Last week, Yuri Guaiana, member of the ALDE Party Individual Members Steering Committee, was arrested in Moscow while standing up for LGBT+ rights. He and his colleagues who work at All Out wanted to deliver more than 2 million signatures against the anti-gay crackdown in Chechnya. Today, on International Day against Homophobia and Transphobia (IDAHOT), Yuri wants to share his experience with us.
Dear Yuri, first and most important question: How are you?
I am fine and I would like to thank you, ALDE Party and the Steering Committee of ALDE Party Individual Members very much indeed for the amazing support and help. The outpouring solidarity from fellow liberals around Europe was awesome and I want to thank everybody. I hope the same energy can now be channelled towards the real issue: the awful violations of human rights in Chechnya.
What was the purpose of your trip to Russia and why now?
I was there to deliver more than 2 million signatures calling on the Prosecutor General of the Russian Republic to conduct a thorough investigation into the arrests, tortures, and killings of gay men in Chechnya and to bring to justice all those responsible.
Russian citizens, including LGBTI people, deserve to live in freedom under the rule of law as everybody else. Russian authorities must respect the international treaties on human rights signed by its representatives.
That’s why over 2 million people around the world, more than the whole population of Chechnya, joined the campaigns run by the Russian LGBT Network, global LGBT rights organisation All Out, global campaigning organisation Avaaz, and the group led by Igor with Change.org.
I believe that no person should have to sacrifice their family or freedom, safety or dignity, because of who they are or who they love – not in Chechnya, not in Russia, not anywhere else.
Tell us a bit about the situation there and how people react to violence?
At the beginning of April, Novaya Gazeta, Anna Politkovskaya’s newspaper, revealed that Chechen authorities were rounding up, torturing and in at least three cases, murdering Chechen residents suspected of being gay.
The New York Time used the word pogrom to describe the events in Chechnya and I believe this is exactly what it is. For the first time in recent history, there is violence against a human group orchestrated by the authorities.
In Chechnya, the practice of honour killing is still in place and therefore authorities can incite families to murder their own relatives to wash away the stain of homosexuality. The mechanism is terrifying: gay men are arrested and tortured to make them reveal other names of gay people.

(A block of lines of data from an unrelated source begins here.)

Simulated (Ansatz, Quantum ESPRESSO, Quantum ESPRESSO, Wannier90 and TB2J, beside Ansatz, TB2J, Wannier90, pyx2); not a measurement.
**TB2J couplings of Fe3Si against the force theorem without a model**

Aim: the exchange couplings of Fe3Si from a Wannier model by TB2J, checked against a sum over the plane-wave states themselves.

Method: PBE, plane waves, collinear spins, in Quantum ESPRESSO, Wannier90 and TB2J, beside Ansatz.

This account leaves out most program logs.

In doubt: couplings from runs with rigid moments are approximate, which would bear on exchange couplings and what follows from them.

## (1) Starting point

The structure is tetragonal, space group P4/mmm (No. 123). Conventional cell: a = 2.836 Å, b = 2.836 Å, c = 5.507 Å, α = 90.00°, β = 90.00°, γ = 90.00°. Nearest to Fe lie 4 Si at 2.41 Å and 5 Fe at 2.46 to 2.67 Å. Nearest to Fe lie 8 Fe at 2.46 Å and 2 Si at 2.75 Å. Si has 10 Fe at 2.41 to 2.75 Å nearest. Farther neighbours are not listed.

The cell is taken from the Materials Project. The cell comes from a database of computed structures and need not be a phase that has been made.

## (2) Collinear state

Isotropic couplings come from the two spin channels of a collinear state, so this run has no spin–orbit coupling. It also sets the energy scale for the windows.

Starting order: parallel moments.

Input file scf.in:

If they survive the tortures, they are released and outed to their families so that they can be sent to a place of no return as pro-Kremlin Chechen leader, Ramzan A. Kadyrov, said. Russia is turning a blind eye to these events because Putin needs Kadyrov to keep the predominant Islamic region under control after two independent wars.
Human rights have no boundaries, that’s why we need to stop this immediately. We know what pogroms in the 19th century led to, this is something that must concern all liberal and all Europe.
We know that you were together with four other activists on this Trip. Who are they and did they also return safely back home?
Yes, I was there with Alexandra Aleksieva, Marina Dedales, Nikita Safronov and Valentina Dekhtiarenko. They are safe now, but we all face a court hearing on May 29th where the judge may sentence us to pay a fine and possible administrative detention.
I’m in Italy now, but they are still there. All Out, the organisation that organised the delivery together with the Russian LGBT network and Avaaz, will pay all our fines. They have already launched a fundraising campaign which can be found on All Out’s website.
Please make a gift to help pay for our fines and other emergency costs. Your donation today will also allow All Out to continue to campaign fearlessly with the Russian partners on the ground. Activists in Russia are heroes. Despite the ever-shrinking space for civil society in Russia, they managed to set up an emergency program to evacuate as many gay men as possible. But they can’t do that alone. Chechen gay man cannot work in any city in Russia because, if they do so, they may be found by their relatives or Kadyrov’s militia. That’s why liberals in a position of power should work to make visas procedures easier for the victims.
Did you feel fear or that your trip would last more than expected somehow? How did the police treat you all?
We planned the delivery meticulously and I trusted a lot the people I worked with, including the Steering Committee of ALDE Party Individual Members. Having said that, an element of tension was certainly there and I was prepared to be detained longer, but the Italian Consulate did an excellent job and we were all freed in less than 24 hours.
I’m particularly relieved that the Russian activists were freed before me. The police treated us well enough.
Would you do that again?
When human rights are at stake we need to intervene. Indeed, this is not a call for reckless action. Before going to a dangerous country, a thorough risk assessment needs to be carried out and the theory of change must be very strong. Moreover, I can’t stress enough how important is to work in close co-operation with partners. I went there only because our Russian partners agreed.
What is your message to the LGBTI community in Russia and elsewhere?
Today is the International Day against Homophobia and Transphobia and we will keep up the fight for the human rights of LGBTI people until no person will have to sacrifice their family or freedom, safety or dignity, because of who they are or who they love.